I don't think this analogy conveys anything particularly useful. The reasons most restaurants don't charge Michelin star prices are:
* Ingredient costs go up rapidly too.
* Because of that, the profit margins are narrow in the restaurant business at all restaurant price levels. There are rich restauranteurs here and there but owning a high end restaurant is still a very risky business venture and many are barely scraping by.
* You become talent bound. Finding chefs who can prepare food at that level is hard. Designing a good menu is very hard. Food is like any other creative art, you can't just arbitrarily decide to make amazing food—many try and fail.
* There is limited demand. Most people can't afford to eat high end food often and even those who can often don't want to go to the same restaurant over and over.
I don't see how any of this maps to the topic being discussed.
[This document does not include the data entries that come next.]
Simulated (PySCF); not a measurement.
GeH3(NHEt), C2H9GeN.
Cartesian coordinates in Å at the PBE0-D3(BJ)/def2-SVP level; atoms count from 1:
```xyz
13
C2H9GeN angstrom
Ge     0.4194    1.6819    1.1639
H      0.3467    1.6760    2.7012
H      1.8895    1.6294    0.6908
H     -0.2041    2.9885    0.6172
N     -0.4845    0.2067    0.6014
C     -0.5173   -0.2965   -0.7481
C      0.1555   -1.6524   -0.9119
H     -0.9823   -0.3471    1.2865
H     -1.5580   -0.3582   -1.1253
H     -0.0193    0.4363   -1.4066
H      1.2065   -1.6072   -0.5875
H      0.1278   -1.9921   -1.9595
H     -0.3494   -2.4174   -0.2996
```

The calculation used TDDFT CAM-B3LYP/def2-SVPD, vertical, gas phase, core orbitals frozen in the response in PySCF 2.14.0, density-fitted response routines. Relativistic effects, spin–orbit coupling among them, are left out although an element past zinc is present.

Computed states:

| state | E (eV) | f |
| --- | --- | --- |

If we're talking about construction work in South-East Asia, the same basic principles apply. Limited demand because there really aren't that many foreigners relative to locals (and some of the foreigners don't have more money than the local middle class anyway), and satisfying the foreigners' more exacting standards, weird ideas about construction and insistence on exotic materials needs more skill than most local construction workers possess, and competent English. That means most people in construction are only going to get to work for a wealthy Westerner through a middleman, and that middleman is going to pay them the standard local rates.